Spark - Random Number Generation

30,922

Solution 1

The reason why the same sequence is repeated is that the random generator is created and initialized with a seed before the data is partitioned. Each partition then starts from the same random seed. Maybe not the most efficient way to do it, but the following should work:

val myClass = new MyClass()
val M = 3

for (m <- 1 to M) {
  val newDF = sqlContext.createDataFrame(myDF
    .map{ 
       val rand = scala.util.Random
       row => RowFactory
      .create(row.getString(0),
        myClass.myMethod(row.getString(2), rand.nextDouble())
    }, myDF.schema)
}

Solution 2

Just use the SQL function rand:

import org.apache.spark.sql.functions._

//df: org.apache.spark.sql.DataFrame = [key: int]

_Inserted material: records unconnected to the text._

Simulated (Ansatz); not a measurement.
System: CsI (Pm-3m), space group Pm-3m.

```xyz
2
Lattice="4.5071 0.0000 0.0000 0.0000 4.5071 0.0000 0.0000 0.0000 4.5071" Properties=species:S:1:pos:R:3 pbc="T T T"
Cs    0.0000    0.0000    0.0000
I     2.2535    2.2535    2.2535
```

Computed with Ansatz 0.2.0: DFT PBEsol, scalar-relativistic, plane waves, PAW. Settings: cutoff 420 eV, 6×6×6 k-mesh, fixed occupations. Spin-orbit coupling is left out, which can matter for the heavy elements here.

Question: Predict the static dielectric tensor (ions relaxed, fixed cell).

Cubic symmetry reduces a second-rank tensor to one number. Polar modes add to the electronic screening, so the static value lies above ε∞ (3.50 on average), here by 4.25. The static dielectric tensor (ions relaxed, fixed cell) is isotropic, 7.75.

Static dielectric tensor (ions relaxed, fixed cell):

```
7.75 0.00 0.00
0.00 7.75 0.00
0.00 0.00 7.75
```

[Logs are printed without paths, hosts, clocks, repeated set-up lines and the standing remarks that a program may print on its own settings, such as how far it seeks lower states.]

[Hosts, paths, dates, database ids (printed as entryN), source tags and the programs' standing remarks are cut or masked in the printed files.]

df.select($"key", rand() as "rand").show
+---+-------------------+
|key|               rand|
+---+-------------------+
|  1| 0.8635073400704648|
|  2| 0.6870153659986652|
|  3|0.18998048357873532|
+---+-------------------+


df.select($"key", rand() as "rand").show
+---+------------------+
|key|              rand|
+---+------------------+
|  1|0.3422484248879837|
|  2|0.2301384925817671|
|  3|0.6959421970071372|
+---+------------------+

Solution 3

According to this post, the best solution is not to put the new scala.util.Random inside the map, nor completely outside (ie. in the driver code), but in an intermediate mapPartitionsWithIndex:

import scala.util.Random
val myAppSeed = 91234
val newRDD = myRDD.mapPartitionsWithIndex { (indx, iter) =>
   val rand = new scala.util.Random(indx+myAppSeed)
   iter.map(x => (x, Array.fill(10)(rand.nextDouble)))
}

Solution 4

Using Spark Dataset API, perhaps for use in an accumulator:

df.withColumn("_n", substring(rand(),3,4).cast("bigint"))
Share:
30,922
Brian
Author by

Brian

Updated on July 09, 2022

Comments

  • Brian
    Brian almost 2 years

    I have written a method that must consider a random number to simulate a Bernoulli distribution. I am using random.nextDouble to generate a number between 0 and 1 then making my decision based on that value given my probability parameter.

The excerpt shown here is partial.